Last Wednesday was the first of four New@Night concerts for this year’s Chamber Music Northwest summer festival. This is the only show at the Alberta Rose Theater for the entire festival, with many concerts migrating to the grungy Armory lobby or the suburban outpost of the Reser Center in Beaverton.
Maybe as an homage to last year’s Seven Pillars show at the Alberta Rose, Andy Akiho’s music hummed quietly on the speakers as patrons walked in and took their seats.
The concert opened with a performance by umama womana, a trio of composer-performers with Han Lash on Harp, Valerie Coleman on flute and Nokothula Ngwenyama on viola: Lash’s Three Shades Without Angles. Lash’s music, as they themself note, owes a lot to the Debussy Trio of the same instrumentation. They don’t need to worry about any anxiety of influence, however. Three Shades Without Angles boasts impressive textural variation guided by harp arpeggios spanning the whole breadth of the instrument. The harmonies built upon the acoustic scale and steady 8th notes drive the music forward like clockwork.

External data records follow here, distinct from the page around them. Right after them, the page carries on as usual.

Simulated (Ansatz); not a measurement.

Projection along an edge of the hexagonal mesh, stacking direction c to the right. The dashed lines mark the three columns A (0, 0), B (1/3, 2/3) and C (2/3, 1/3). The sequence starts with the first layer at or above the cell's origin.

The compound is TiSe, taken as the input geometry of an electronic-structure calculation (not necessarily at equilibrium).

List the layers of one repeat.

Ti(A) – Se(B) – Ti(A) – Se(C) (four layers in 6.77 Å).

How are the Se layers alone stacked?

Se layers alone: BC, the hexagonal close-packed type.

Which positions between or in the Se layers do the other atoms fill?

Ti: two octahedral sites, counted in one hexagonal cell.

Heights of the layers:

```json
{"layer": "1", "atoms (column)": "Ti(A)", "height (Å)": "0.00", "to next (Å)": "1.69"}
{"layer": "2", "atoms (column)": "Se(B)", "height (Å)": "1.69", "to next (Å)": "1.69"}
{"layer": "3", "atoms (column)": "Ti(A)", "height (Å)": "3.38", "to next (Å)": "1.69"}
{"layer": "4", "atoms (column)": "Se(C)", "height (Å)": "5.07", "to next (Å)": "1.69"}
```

You can sense the connection between the three members of umama womana in this piece: their playing was tight and fluid. Each member of the group had a piece on the night’s program, which opened the concert and the whole New@Night series wonderfully and was perfect for setting the vibe.
I was happy to see two additions to the program, since the printed roster seemed so short. The first of which was Wild Grass by Zhou Long, named for the poem by influential Chinese poet Lu Xun. There seemed to be a big daoist influence on the poem, based on the excerpt we saw projected, musing on humanity’s connection with nature, life and death. It’s hard to say that a piece of music exhibits those daoist qualities, but Long’s Wild Grass left a lot of empty space between notes, letting each phrase speak on its own and reminding me of the poetry of the Dao De Jing.
Edward Arron’s incredible cello performance was a highlight of the night. The word “breathtaking” is a huge cliche, but during Wild Grass the audience was so enraptured you could literally hear people breathing on the other side of the room. You could even hear the air swirling above you. It was a poetic performance, giving weight and significance to every swell, every microtonal inflection and every gesture.
The centerpiece of the program was the String Trio by R. Murray Schafer, who passed away recently (read my Artswatch obituary of him here). CMNW artistic director Soovin Kim revealed in his pre-performance commentary that he actually encouraged the commissioning of this piece back in 2009, as Schafer is one of his favorite composers.
Schafer’s trio shows the same amount of creativity and depth of color as any of his string quartets, which are probably his most well-cherished works. The Mahler quotation near the end–from the “Adagio” of the unfinished Tenth Symphony–was a nice touch. It was a stunning performance, full of vivacious energy bursting into tender F major melodies. Arron returned on cello alongside violinist Jessica Lee and violist Hanna Lee.
You may be wondering, “wait, this concert is playing an R. Murray Schafer piece that isn’t the one for flute, viola and harp that is perfect for umama womana?” Well, they are playing it this coming Sunday and Monday (at Kaul and Lincoln Hall respectively), alongside their own works and music by Kodály and Rachmaninoff. Also, don’t be such a smart-aleck.
Valerie Coleman came out again, with Jessica Lee and Arron, for her Maombi Asante. It was upbeat and motile, driven forward by pizzicato cello ostinati that provided a foundation for Coleman’s flute solos. There were also bluesy inflections all over the place, which I’m always happy to hear in a classical music setting.
This would’ve made a great closing piece, but then we got an encore of Ngewenyama’s Rising–a full multimedia production, featuring Ngwenyama playing over a layered, pre-recorded violin tape a la Reich’s Electric Counterpoint while also filtering her violin through a big multi-effects unit.
The accompanying film featured dancing by a Zimbabwean dancer with choreography that aligned tightly with the rhythms and gestures of Ngwenyama’s score. Overall a solid end to the evening, ending with the more up-tempo pieces and leaving the headier stuff for the middle.
The remaining New@Night concerts are all in the lobby of the Armory in downtown Portland near Powell’s. It’s a tight but beautiful space with surprisingly decent acoustics. Next week’s concert features clarinetist Anthony McGill–principal for the New York Phil–playing music by Adolphus Hailstork and James Lee III, alongside pianist Stewart Goodyear performing his own Piano Sonata and the CMNW Artists-in-Residence Catalyst Quartet playing eleven miniature string quartets by a bunch of names you’ve heard before and a bunch more you will know soon.